Straw Bale Gardening Basics with Determinate Tomatoes

Straw Bale Gardening Basics with Determinate Tomatoes
(Join Me for Another Garden Experiment)

'Straw Bale' gardening has been something that keeps showing up in some of the Google+ gardening communities. It has peaked my interest and I did have a seasoned bale of straw from last fall in the garden. I figure why not give it a try and see if it is effective. Another garden experiment to occupy my time.

A straw bale is essentially a raised bed and a container. The theory is that the tomatoes or vegetables can root right into the bale. Bales will hold moisture and have a degree of nutrients. Not only can you grow tomatoes in a bale, you can use the used and decomposed straw to improve your garden soil in the following years.

A NEW straw bale has to be conditioned for about 14 days. A bale has to go through a composting stage like a pile of green cut grass. In my case, my bale is from last year so it is ready to plant. New bales should be soaked for 14 days to let the microbes do their thing to the newly cut straw. Some people jump start this process with a high nitrogen fertilizer and even use urine to start the process. Just soak the bale with it.

Once the composting process has occurred you can plant the tomato or vegetables. You don't want the heat generated from the compost process to potentially harm plants and you don't want the microbes challenging the plants for nitrogen and other nutrients. Let the process finish before you plant.
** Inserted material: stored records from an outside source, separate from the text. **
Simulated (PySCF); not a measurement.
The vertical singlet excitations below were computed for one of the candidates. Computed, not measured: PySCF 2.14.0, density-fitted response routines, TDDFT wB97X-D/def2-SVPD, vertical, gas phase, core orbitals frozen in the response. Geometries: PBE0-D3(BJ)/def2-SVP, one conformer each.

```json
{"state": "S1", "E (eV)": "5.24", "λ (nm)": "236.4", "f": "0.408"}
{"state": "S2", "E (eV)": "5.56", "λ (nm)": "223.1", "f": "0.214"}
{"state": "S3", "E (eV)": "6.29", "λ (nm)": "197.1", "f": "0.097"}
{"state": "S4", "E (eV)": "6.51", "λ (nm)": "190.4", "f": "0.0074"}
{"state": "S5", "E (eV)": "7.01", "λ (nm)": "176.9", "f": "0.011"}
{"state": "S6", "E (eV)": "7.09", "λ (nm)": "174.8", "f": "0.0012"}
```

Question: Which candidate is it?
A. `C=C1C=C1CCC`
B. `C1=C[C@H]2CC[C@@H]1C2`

I planted 3 determinate tomatoes that will each get about 2 feet tall. I am starting small to see if I can manage a straw bale. You want to make sure you add soil to the hole and work it in, before putting in the tomato. You want to ensure the roots contact the soil and the soil thoroughly contacts the straw. Over fill the planting hole with more soil once the tomato is dropped in and pack it tightly around the planted tomato. That is the basic set up for planting in a straw bale. Wish me luck!